Much has been made about her wardrobe and accessories — carefully chosen, as is everything about a Capital-A-list celebrity who has spent much of her life in front of the cameras — which conveyed a sort of stealthy-wealthy insouciance. But let’s not forget another way in which we consumers (and celebrities in particular) communicate with one another: our bottled water.During at least two days of the trial, which ended Thursday with a judgment in Paltrow’s favor, the actress toted a half-liter green glass bottle from which she took fortifying swigs. At first squint, you might have thought it was Perrier, the OG of status-symbol bottled water. Or Pellegrino, perhaps — an Italian brand that also would look at home on the white-linen tablecloths of power-lunchers doing multi-zero deals.


But it was, as some sharp-eyed viewers determined, a brand called the Mountain Valley, which has low-key claimed a spot among the aforementioned classics of the genre, as well as trendier brands, as a bottled water of choice for the rich and famous.


Mountain Valley also made a cameo in the hands of another one-percenter pop-culture figure this week: In the premiere of the HBO drama “Succession,” Siobhan “Shiv” Roy, one of the three scheming scions of a vast media fortune, is also shown drinking a bottle as she plots her next move.

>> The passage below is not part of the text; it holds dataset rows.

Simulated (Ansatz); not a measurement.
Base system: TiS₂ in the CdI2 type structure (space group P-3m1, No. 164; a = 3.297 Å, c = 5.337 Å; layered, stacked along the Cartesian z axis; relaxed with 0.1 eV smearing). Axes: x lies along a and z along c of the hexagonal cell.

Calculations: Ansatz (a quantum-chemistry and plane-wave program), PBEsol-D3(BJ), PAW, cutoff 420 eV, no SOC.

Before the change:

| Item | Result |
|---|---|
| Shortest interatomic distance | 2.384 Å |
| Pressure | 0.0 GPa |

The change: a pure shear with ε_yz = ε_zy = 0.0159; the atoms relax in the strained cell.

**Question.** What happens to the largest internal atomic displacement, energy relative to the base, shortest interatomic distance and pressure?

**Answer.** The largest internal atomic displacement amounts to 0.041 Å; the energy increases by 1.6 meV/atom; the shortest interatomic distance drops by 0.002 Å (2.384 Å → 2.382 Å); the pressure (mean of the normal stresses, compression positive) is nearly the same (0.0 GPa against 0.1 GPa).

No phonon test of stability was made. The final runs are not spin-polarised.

The brand, an Arkansas-based company that’s been around since 1871, is accessible and rarefied — a balance that both Paltrow and the fictional Shiv Roy have had to navigate. As my colleague Ashley Fetters Maloy wrote in her excellent dissection of Paltrow’s sartorial choices, “She has simultaneously telegraphed two messages that very well could have been at odds: ‘Look, I’m just a mom who tried to take her teenagers on a nice ski vacation,’ and ‘Yes I am wealthy and famous, and I shan’t be wasting my time on this.’”


Mountain Valley is relatively affordable (you can pick up a liter for $3.19 at Safeway) but still telegraphs status. “I spent all my life intimidated by any H2O product that is packaged in a green glass bottle,” said a TikTok user named makeupartistatlaw who, inspired by Paltrow’s beverage, reviewed the brand. “I always assumed it was out of my league.”